Density Estimation

Histograms

Given data \(x_1,...,x_n\) and "bins" \(B_k = [u_{k-1}, u_k), k=1,...,m\), then

\[\text{hist}(x)=\frac{1}{n(u_k-u_{k-1})}\sum^n \mathbb I(x_i \in B_k)\]

Note that \(\text{hist}\) is a pdf since \(\text{hist}(x)\geq 0\) and

\[\begin{align*} \int_{-\infty}^\infty \text{hist}(x)dx &= \sum^m \int_{B_k} \text{hist}(x)dx\\ &= n^{-1}\sum^n_{i=1}\sum_{k=1}^m \mathbb I(x_i \in B_k) \int_{B_k} \frac{1}{u_k - u_{k-1}}dx \\ &= 1 \end{align*}\]

Histogram depends on number of bins and boundaries of the bins.

Substitution principle estimation

Consider the empirical distribution function

\[\hat F(x) = \frac{1}{n}\sum_{i=1}^n \mathbb I(X_i \leq x)\]

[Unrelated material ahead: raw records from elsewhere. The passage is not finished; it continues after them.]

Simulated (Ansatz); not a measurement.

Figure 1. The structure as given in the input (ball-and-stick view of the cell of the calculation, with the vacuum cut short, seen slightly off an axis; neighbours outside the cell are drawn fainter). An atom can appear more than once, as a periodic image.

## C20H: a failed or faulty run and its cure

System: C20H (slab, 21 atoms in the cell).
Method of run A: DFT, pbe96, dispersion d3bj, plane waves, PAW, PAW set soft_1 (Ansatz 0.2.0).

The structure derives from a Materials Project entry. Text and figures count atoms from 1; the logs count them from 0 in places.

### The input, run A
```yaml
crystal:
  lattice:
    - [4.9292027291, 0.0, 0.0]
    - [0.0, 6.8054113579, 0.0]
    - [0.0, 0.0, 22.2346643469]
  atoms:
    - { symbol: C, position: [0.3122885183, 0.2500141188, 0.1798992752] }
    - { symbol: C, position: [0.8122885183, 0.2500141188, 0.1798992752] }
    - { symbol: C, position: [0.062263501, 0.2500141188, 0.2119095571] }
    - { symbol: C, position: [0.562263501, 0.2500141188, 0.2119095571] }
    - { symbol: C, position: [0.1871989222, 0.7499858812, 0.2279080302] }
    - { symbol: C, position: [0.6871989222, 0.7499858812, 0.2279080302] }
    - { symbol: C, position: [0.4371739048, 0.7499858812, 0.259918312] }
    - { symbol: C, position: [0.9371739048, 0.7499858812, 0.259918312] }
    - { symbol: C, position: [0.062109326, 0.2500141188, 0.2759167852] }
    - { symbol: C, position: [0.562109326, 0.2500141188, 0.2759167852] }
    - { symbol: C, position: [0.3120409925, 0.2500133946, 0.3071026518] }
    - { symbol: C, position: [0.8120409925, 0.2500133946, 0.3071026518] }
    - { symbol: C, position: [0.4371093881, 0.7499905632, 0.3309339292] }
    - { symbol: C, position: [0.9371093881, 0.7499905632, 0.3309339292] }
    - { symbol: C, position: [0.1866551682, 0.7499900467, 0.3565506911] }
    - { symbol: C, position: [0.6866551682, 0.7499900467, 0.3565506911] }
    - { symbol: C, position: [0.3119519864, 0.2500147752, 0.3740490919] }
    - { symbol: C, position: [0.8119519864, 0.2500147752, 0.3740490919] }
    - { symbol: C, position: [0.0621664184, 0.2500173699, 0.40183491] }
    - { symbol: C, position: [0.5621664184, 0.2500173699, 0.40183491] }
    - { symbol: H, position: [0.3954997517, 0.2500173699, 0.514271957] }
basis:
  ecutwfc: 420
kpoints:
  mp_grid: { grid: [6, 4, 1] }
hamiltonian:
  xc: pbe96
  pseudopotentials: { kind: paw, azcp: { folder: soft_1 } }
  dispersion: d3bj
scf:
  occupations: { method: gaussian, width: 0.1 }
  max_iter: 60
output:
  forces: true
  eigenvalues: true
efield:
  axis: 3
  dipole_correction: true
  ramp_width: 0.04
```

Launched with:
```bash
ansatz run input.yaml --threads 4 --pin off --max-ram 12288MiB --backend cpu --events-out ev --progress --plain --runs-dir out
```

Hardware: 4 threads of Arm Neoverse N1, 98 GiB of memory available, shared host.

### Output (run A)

However, we cannot derive any \(f\) since this is not differentiable.

Kernel Density estimation

Start with a density function \(w(x)\), i.e. a kernel

Given \(w\) and a bandwidth \(h\), define the kernel density estimator

\[\hat f_h (x) = \frac{1}{nh}\sum^n w(\frac{x-xX_i}{h})\]

bandwidth controls the amount of smoothing, as \(h\) increases, the estimator \(\hat f_h(x)\) becomes smoother.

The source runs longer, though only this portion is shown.